From: Jonathan Cameron <Jonathan.Cameron@huawei.com>
To: Jon Pan-Doh <pandoh@google.com>
Cc: Bjorn Helgaas <bhelgaas@google.com>,
Karolina Stolarek <karolina.stolarek@oracle.com>,
<linux-pci@vger.kernel.org>,
Martin Petersen <martin.petersen@oracle.com>,
Ben Fuller <ben.fuller@oracle.com>,
"Drew Walton" <drewwalton@microsoft.com>,
Anil Agrawal <anilagrawal@meta.com>,
Tony Luck <tony.luck@intel.com>
Subject: Re: [PATCH 6/8] PCI/AER: Add AER sysfs attributes for ratelimits
Date: Fri, 31 Jan 2025 14:32:46 +0000 [thread overview]
Message-ID: <20250131143246.000037a2@huawei.com> (raw)

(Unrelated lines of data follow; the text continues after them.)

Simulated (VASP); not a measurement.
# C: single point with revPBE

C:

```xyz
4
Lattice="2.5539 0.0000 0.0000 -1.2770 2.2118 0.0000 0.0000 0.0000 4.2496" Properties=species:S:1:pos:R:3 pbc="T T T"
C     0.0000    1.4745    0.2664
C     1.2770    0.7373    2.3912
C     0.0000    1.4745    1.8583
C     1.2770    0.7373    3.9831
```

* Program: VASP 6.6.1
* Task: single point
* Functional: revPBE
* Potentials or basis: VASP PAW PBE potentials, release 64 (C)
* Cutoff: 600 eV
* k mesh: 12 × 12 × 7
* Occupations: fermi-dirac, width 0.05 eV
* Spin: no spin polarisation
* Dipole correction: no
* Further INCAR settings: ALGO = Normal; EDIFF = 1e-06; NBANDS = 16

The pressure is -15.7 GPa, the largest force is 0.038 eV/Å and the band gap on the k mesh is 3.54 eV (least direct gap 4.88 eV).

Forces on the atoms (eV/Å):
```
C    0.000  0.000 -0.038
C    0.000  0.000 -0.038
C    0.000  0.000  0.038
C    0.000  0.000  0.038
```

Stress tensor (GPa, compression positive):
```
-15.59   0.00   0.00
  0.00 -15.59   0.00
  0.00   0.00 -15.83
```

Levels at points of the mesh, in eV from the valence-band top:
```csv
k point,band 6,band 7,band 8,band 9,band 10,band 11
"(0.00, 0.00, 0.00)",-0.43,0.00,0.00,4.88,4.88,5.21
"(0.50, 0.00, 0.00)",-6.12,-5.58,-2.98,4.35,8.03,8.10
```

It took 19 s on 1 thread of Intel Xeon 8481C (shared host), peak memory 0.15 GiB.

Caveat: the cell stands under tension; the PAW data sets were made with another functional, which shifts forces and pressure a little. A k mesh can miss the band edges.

In-Reply-To: <20250115074301.3514927-7-pandoh@google.com>
On Tue, 14 Jan 2025 23:42:58 -0800
Jon Pan-Doh <pandoh@google.com> wrote:
> Allow userspace to read/write ratelimits per device. Create aer/ sysfs
> directory to store them and any future aer configs.
>
> Tested using aer-inject[1] tool. Configured correctable log/irq ratelimits
> to 5/10 respectively. Sent 12 AER errors. Observed 5 errors logged while
> AER stats (cat /sys/bus/pci/devices/<dev>/aer_dev_correctable) shows 11
> (1 masked).
>
> Before: CEMsk: BadTLP-
> After: CEMsk: BadTLP+.
>
> [1] https://git.kernel.org/pub/scm/linux/kernel/git/gong.chen/aer-inject.git
>
> Signed-off-by: Jon Pan-Doh <pandoh@google.com>
> ---
> .../testing/sysfs-bus-pci-devices-aer_stats | 32 +++++++++++
> Documentation/PCI/pcieaer-howto.rst | 4 +-
> drivers/pci/pci-sysfs.c | 1 +
> drivers/pci/pci.h | 1 +
> drivers/pci/pcie/aer.c | 56 +++++++++++++++++++
> 5 files changed, 93 insertions(+), 1 deletion(-)
>
> diff --git a/Documentation/ABI/testing/sysfs-bus-pci-devices-aer_stats b/Documentation/ABI/testing/sysfs-bus-pci-devices-aer_stats
> index d1f67bb81d5d..c680a53af0f4 100644
> --- a/Documentation/ABI/testing/sysfs-bus-pci-devices-aer_stats
> +++ b/Documentation/ABI/testing/sysfs-bus-pci-devices-aer_stats
> @@ -117,3 +117,35 @@ Date: July 2018
> KernelVersion: 4.19.0
> Contact: linux-pci@vger.kernel.org, rajatja@google.com
> Description: Total number of ERR_NONFATAL messages reported to rootport.
> +
> +PCIe AER ratelimits
> +----------------------------
Purely from an rst formatting point of view (this gets picked up in the docs
build) --- should extend I think only under the text.
> +
> +These attributes show up under all the devices that are AER capable. Provides
> +configurable ratelimits of logs/irq per error type. Writing a nonzero value
> +changes the number of errors (burst) allowed per 5 second window before
> +ratelimiting. Reading gets the current ratelimits.
> +
> +What: /sys/bus/pci/devices/<dev>/aer/ratelimit_cor_irq
> +Date: Jan 2025
> +KernelVersion: 6.14.0
> +Contact: linux-pci@vger.kernel.org, pandoh@google.com
> +Description: IRQ ratelimit for correctable errors.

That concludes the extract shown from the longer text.